Now where were we? Oh--right here! Like a parent reading his kids their favorite story, Peter Jackson begins the second enthrallment in his version of J.R.R. Tolkien's The Lord of the Rings trilogy just about where The Fellowship of the Ring left off. It's a literal cliff-hanger: the wizard Gandalf (Ian McKellen) clinging to a precipice and falling--to his doom? And now, on with the story.
The Two Towers clarifies Jackson's vision that the end result will be not three films but a single majestic nine-hour artifact--one likely to become the supreme film adventure of our time. Towers, while not quite so varied as Fellowship in its moods and settings, has a grave gusto that energizes every moment.
A pall hangs over the realm of Rohan, where King Theoden (Bernard Hill) has been bewitched by the evil Saruman (Christopher Lee). Heroic Aragorn (Viggo Mortensen) bands with a revived Gandalf to defend Rohan against Saruman's soldier-clones. But the film's true battle is between Frodo the Hobbit (Elijah Wood) and the great Ring in his care. Frodo can feel its power to sap and seduce. He can see it too in Gollum, a creepy creature who has been corrupted by having once possessed the Ring. Gollum's cringing present could be the Hobbit's future.
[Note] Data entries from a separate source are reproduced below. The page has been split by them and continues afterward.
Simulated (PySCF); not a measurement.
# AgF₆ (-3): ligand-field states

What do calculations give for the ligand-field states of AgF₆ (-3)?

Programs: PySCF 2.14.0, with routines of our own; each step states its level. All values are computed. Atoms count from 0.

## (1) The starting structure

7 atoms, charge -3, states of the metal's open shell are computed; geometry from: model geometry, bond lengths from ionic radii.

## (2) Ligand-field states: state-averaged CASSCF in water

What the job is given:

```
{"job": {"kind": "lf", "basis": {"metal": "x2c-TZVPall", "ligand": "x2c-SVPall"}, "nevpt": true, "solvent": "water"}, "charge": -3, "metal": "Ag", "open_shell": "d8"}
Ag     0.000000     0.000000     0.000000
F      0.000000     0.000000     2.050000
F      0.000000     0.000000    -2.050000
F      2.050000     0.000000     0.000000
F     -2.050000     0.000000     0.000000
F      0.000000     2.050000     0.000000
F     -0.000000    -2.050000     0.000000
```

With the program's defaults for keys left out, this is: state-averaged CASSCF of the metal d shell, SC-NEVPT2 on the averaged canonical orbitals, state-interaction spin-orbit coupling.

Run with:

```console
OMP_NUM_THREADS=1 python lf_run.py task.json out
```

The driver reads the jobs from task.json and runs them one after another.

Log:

Though the crepe of impending war hangs over Towers, the film is vivid with melodrama, conflicted love and potent new characters. Treebeard, a tall sylvan sage reluctantly drawn into the conflict, has the stately, smiling gravity of George Bernard Shaw. And the digitized Gollum is wonderfully complex, a damned creature slipping in and out of his own private hell. At first a whiny Jar Jar Binks as he might be played by Klaus Kinski, Gollum soon reveals a complex pathos and a facility of expression no human actor could match. He is another example of Jackson's pursuit of a tone both entertaining and serious. No smirking allowed.
Tolkien, who wrote much of the trilogy during World War II, denied that his tale was analogous to that great battle. Believe who will. But it is hard to miss connections with a new struggle. The Fellowship can be seen as Western democracies now besieged by the lunatic faction of Islamic fundamentalism. (Saruman, as played by the tall, lean, bearded Lee, looks eerily like Osama bin Laden.) The enemy's power seems overwhelming, untouchable; its ruthlessness makes strong nations shiver. "So much death," King Theoden says. "What can men do against such reckless hate?" Aragorn replies, "Ride out to meet them."
The Two Towers is a call not for pre-emptive action, but to find the will and cunning to defeat an insidious foe. It is also, mainly, a thrilling work of film craft. --R.C.